Selling products in more than one market might lead to a vast amount of market adaptations for sales materials

Some definitions

To get a better understanding of the expressions used in the field of translation here are some definitions:

Source = the text to be translated

Target = the translated text in another language or in the same language but in e.g. another dialect

Segment = the smallest unit to translate that is used in a translation memory (Standard: one sentence is one segment)

Master = an asset, from which language variants are derivated

TM = translation memory

CAT = Computer-Aided Translation (makes use of a TMS)

TMS = Translation Memory System

TMX/TBX/SRX = Exchange formats for translation memorys/teminology databases/segmentation rules

Match (quote) = accordance rate between a segment to translate and existing segments in the TM

Alignment = feeding a TM with existing translations (normally supported by a tool)

Main parts of a TMS/CAT tool

A TMS is not google translate

It is important not to mix it up with a translation memory system (TMS) with automated translation tools like google translate. A TMS “learns” via usage. In the beginning, it is empty and has to be filled manually by translating texts or by the import of an existing translation memory.

TMX/TBX/SRX

All these abbreviations stand for an interchange format between different TMS. Most of the Systems support these formats:

TMX = Translation Memory Exchange

TBX = Terminology Database Exchange

SRX = Segmentation Rules Exchange

censhare supports these formats as they are open standards

Segmentation

Let’s start with segmentation and why it is necessary: The goal of the segmentation is to break the source text into bite-size chunks large enough for translation without compromising the context and maintaining the ability to create matches with existing translations in your TMS.

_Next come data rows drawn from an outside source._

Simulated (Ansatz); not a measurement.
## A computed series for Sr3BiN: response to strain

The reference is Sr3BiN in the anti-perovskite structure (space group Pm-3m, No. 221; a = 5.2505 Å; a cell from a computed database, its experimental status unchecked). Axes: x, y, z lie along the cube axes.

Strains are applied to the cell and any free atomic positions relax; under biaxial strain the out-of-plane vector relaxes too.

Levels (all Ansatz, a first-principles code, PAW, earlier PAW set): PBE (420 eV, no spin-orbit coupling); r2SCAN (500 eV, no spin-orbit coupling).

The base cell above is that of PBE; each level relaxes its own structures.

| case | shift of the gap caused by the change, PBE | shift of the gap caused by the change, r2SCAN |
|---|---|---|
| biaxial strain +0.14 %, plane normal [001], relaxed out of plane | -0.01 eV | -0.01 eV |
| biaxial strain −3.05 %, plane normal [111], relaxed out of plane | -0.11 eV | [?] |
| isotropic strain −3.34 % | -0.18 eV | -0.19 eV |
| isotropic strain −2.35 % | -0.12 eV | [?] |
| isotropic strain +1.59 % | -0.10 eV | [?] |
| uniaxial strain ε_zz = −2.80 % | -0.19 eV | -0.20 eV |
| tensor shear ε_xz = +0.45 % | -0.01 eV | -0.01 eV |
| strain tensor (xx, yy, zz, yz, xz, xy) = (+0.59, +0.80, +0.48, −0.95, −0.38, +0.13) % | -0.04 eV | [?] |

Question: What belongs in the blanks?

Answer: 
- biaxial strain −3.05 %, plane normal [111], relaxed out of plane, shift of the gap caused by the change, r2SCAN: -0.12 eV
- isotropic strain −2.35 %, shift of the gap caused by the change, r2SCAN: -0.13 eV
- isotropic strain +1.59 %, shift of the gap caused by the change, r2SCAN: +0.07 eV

In an ideal world, every individual word would become segmented but at the risk of compromising syntax. To maintain context, paragraphs as segments would be desirable but this, in turn, could lead to fewer similar segments.

In short:

A segment almost represents a sentence. These sentences or segments are stored as bilingual pairs (source and target) in the TM.

To know how to split the source into segments, segmentation rules are used. One main topic is to differentiate between “.” closing a sentence and an abbreviation “.”

censhare uses the okapi framework for text segmentation. The framework is open-source, so every customer can adapt the rules and also contribute to the framework. censhare itself does not provide any services for this.

Translation memory

The translation memory stores pairs of source and target segments. If a new source segment needs translating, the TMS checks whether there is already a source segment or a similar source segment in the TM. The occurrence ratio between a new segment and a segment in the memory is calculated and shown as a match rate in percent. A 100% match means that there is an already existing identical segment in the TM.

The TM does not know if the translation is correct or not. It's just a simple database. Therefore, it's the job of the translator to provide correct translations.

So if the same text is translated twice in different ways, it will show up two 100% matches if a new text to translate contains existing segments. Now the translator has to decide, which of the 100% matches he will use.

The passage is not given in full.